Studying the collapse of the USSR, Chinese and Western scholars identified as the main folly, the simultaneity of drastic economic and political reform. China avoided that blunder and achieved the greatest economic miracle in history.
Sri Lanka has quadruple imperatives: order and stability, economic adjustment, rapid revival of growth and swift addressing of equity issues and poverty reduction so as to circumvent further sociopolitical turmoil.
Each of these requires the executive presidency as an instrument, and the total package certainly does. Any attempt to undertake this quadruple task with all its tensions and volatility while the state framework is decapitated or de-centred by the abolition of the executive presidency, would amount to “state suicide”.
If the political and civic leadership press the button of abolition of the executive presidency rather than stopping with the button of reforming it by repealing the 20th Amendment, it risks plunging the country into a long conflict, or conflicts of many kinds along many axial routes.
The JVP-NPP and FSP emphasise the need to abolish the executive presidency while leftists the world over celebrate Brazil’s Lula’s entry into the Presidential contest as a front-runner in the race. Recently elected President of Chile, Gabriel Boric, is a former student leader of the left who came to prominence during the massive street protests against neo-liberal economic policy.
Austin Fernando recently listed in these pages, the main “non-negotiable” demands of GotaGoGama after an extended visit:
“Gotabaya Rajapaksa should leave office; The Rajapaksa clan should be removed from the Government; The 20th Amendment must be repealed and an upgraded version of the 19th Amendment brought in as the 21st Amendment, and All stolen national assets should be traced and returned while the culprits are punished severely.”
This list amply proves that the demand for the abolition rather than the democratisation of the executive presidential system does not arise organically from the ongoing democratic revolution; it is not a political superstructure of the Aragalaya. It is an interpolation by ideologically-driven groupings of the Left and the liberal Right. Meanwhile the neo-conservative Gotabaya camp balks at reforming the executive presidency and immediately removing the 20th Amendment.

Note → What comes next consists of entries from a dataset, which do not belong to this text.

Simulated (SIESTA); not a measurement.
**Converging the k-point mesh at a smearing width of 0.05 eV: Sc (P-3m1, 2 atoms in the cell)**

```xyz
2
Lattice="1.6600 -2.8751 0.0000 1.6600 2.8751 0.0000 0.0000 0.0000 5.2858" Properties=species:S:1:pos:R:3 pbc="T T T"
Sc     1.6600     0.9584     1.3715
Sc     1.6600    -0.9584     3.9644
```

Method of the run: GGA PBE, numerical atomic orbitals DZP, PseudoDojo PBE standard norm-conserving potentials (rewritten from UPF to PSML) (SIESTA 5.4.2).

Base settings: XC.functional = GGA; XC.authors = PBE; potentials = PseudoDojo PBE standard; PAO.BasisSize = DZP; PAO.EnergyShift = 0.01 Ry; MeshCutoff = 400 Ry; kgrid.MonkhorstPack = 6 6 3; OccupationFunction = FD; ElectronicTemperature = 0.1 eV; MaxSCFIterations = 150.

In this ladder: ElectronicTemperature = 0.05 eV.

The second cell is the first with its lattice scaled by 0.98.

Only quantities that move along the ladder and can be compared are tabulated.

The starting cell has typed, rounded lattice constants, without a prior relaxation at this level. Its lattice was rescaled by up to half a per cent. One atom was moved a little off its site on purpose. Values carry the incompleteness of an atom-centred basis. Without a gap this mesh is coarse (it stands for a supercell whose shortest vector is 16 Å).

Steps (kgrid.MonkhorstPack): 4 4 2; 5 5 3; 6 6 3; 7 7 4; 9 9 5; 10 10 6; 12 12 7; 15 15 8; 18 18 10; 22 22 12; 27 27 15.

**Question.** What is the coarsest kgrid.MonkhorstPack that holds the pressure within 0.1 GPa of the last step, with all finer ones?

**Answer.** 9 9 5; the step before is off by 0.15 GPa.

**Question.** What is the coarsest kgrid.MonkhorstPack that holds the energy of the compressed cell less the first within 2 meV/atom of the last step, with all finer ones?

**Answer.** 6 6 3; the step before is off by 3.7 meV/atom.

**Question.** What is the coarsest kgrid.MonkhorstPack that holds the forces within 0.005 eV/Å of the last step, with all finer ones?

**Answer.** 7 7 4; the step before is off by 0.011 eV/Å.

What is lacking is the policy of an enlightened, Realist centre; a progressive-centrist political paradigm.
BASL blunder
The 20th Amendment –not the executive presidency—is the problem. It is one extreme. Abolition of the executive presidency rather than only the 20th Amendment is not a solution, only the inversion of the problem. It is the opposite extreme; the antipode of the 20th Amendment. The executive presidency without the 20th Amendment is the solution or centrepiece of it. It is the Middle Path and the Golden Mean. Departure from it inevitably triggers a new cycle of crisis and conflict.
Revolutions are broadly divisible into those that look backward and those that look forward. This division tends to coincide with those that are purely national and those that are derived from and attempt to represent the universal.
The so-called English revolution(s) represent the first category of harking back to a presumed pristine past. The American Revolution inaugurated the second category.
The Founding Fathers had every reason to look to the English parliamentary tradition as a model but chose not to, studying instead the political thought of ancient Greece (mainly Aristotle’s pioneering categorisations) and the Roman republic (overthrown by Caesarism). They opted for a mixed, balanced system as suggested by Aristotle and the later historians of the Roman Republic, commingled of course with the theories of Locke and Montesquieu.
The elected Presidency, refracted through the electoral college due to the federal nature of America, was the result.
The second major model of a democratic presidency was that of France. Given the extreme political and ideological volatility of French society and history, and following the dark days of Petain’s collaborationism, General de Gaulle inaugurated the Fifth Republic with its directly, nationally elected French presidency. One can imagine what the stability of France would’ve been had there been no executive Presidency when the Yellow Vests protests swept the country.
Both the American and French presidencies are quite conscious expressions of the spirit of republicanism. By contrast, the Westminster model coexists with a monarchy and the absence of a written constitution. Britain is no republic. Thus, the US-French presidential model is a far more advanced product than the Westminster model so beloved of Lankan liberals.
Why should Sri Lanka which has a presidential system arising out of the great democratic struggle against an earlier model of closed economy combined with family rule, that of Madam Bandaranaike’s ‘seven-year curse’, be abandoned instead of being reformed?
Why abandon an advanced universally adopted system in favour of a return to a parliamentary model which gave us the disenfranchisement of the hill-country plantation workers, Sinhala Only, the abolition of the independent Public Service Commission, district-wise and media-wise standardisation of university entrance, the hegemonistic Constitutional privileging of Sinhala and Buddhism, the adoption of separatism, the founding and first rebellion of the JVP, the birth of the Tamil Tigers and the beginning of guerilla war in the North?
There is a Sinhala children’s tale about a pundit who advised that the problem of a goat whose head was accidentally stuck in a clay pot should be solved by decapitating the goat. The point of the satirical tale was of course that the obvious and rational solution of shattering the clay pot was not recommended by the pundit. What is true of the goat is also true of Gota. The proposal of the BASL and the drafters of the SJB’s gazetted 21st Amendment that the executive presidency be abolished, is similar to the solution of decapitation proposed by the pundit, rather than the win-win solution of cracking the clay pot, i.e., the autocratic 20th Amendment.